Wall Street Plans to Load Up Crypto Bags
Institutions make their mark in the Web3 revolution with DeFi and ETFs.
More than 80% of the surveyed institutional investors are likely to boost their cryptocurrency holdings in 2025, with most planning to commit over 5% of their portfolios to digital assets, showed a Coinbase/EY-Parthenon study of 352 global investment firms.
The survey, conducted in January as Bitcoin surged past $108,000, captures a financial sector increasingly comfortable with cryptocurrency as an asset class.
Lower interest rates are among the factors pushing portfolio managers toward digital assets and DeFi for enhanced returns, the survey revealed.
Besides lower rates, the respondents noted a couple more motivators that pushed them to consider digital asset allocation.
Regulatory clarity (52% cited it as their top concern)
Custody framework certainty (50%)
Higher return potential in a post-rate-cut environment
Beyond Bitcoin: Altcoins Gain Traction
The survey found XRP slightly outpaced Solana in institutional ownership at 34% versus 30%.
XRP's regulatory clarity following Ripple's partial legal victory likely enhanced its appeal, while Solana's technical capabilities and growing DeFi ecosystem continue attracting institutional interest.
Even Dogecoin, once dismissed as a joke, now finds itself in 25% of institutional portfolios.
ETF Factor
The investment vehicles matter as much as the assets themselves.
Sixty percent of respondents prefer registered products like ETFs for their crypto exposure, though 29% maintain direct holdings through digital wallets.
This hybrid approach combines the regulatory comfort and ease of access that ETFs provide with the additional yield opportunities available through direct ownership, such as staking and lending.
With applications pending for XRP, Solana, and other altcoin ETFs, the accessibility landscape could expand dramatically in 2025.
DeFi
Most striking is the projected adoption of decentralised finance platforms, with 75% of institutions expecting to utilise DeFi within two years.
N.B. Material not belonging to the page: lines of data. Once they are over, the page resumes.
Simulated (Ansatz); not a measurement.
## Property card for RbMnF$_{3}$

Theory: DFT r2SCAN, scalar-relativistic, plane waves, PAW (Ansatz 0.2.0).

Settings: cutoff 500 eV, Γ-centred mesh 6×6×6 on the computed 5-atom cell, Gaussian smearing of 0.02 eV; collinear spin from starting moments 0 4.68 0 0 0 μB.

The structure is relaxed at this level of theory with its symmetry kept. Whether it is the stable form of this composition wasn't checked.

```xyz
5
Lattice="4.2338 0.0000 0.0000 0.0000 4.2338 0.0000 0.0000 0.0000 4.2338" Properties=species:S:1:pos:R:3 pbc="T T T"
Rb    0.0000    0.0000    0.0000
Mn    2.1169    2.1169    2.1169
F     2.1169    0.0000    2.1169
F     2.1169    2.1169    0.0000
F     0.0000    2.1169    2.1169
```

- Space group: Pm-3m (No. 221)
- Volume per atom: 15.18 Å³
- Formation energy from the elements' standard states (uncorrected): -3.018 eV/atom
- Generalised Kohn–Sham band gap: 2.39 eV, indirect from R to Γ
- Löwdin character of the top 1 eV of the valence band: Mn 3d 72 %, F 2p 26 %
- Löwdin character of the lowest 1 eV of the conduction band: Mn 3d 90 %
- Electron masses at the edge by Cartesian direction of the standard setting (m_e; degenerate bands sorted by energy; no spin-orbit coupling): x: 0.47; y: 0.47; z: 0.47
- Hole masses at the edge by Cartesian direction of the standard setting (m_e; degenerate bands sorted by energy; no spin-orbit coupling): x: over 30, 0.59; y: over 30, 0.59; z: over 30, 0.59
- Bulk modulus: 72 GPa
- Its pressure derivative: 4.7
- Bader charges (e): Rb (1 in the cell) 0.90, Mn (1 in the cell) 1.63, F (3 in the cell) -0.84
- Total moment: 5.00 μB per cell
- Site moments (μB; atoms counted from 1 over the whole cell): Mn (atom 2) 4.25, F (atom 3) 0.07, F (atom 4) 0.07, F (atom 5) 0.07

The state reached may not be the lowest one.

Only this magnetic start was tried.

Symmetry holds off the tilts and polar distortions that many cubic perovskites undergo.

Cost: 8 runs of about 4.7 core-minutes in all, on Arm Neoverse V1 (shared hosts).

This rapid integration suggests traditional finance is being reimagined, with major institutions poised to leverage DeFi for yield generation and settlements — potentially signalling a paradigm shift in financial infrastructure.
Regulatory questions also linger despite the administration's crypto-friendly stance. The SEC's new Crypto Task Force and proposed legislation to shift oversight to the CFTC remain works in progress.
Nevertheless, the trajectory appears clear: cryptocurrency is shedding its outsider status and becoming integral to institutional strategy.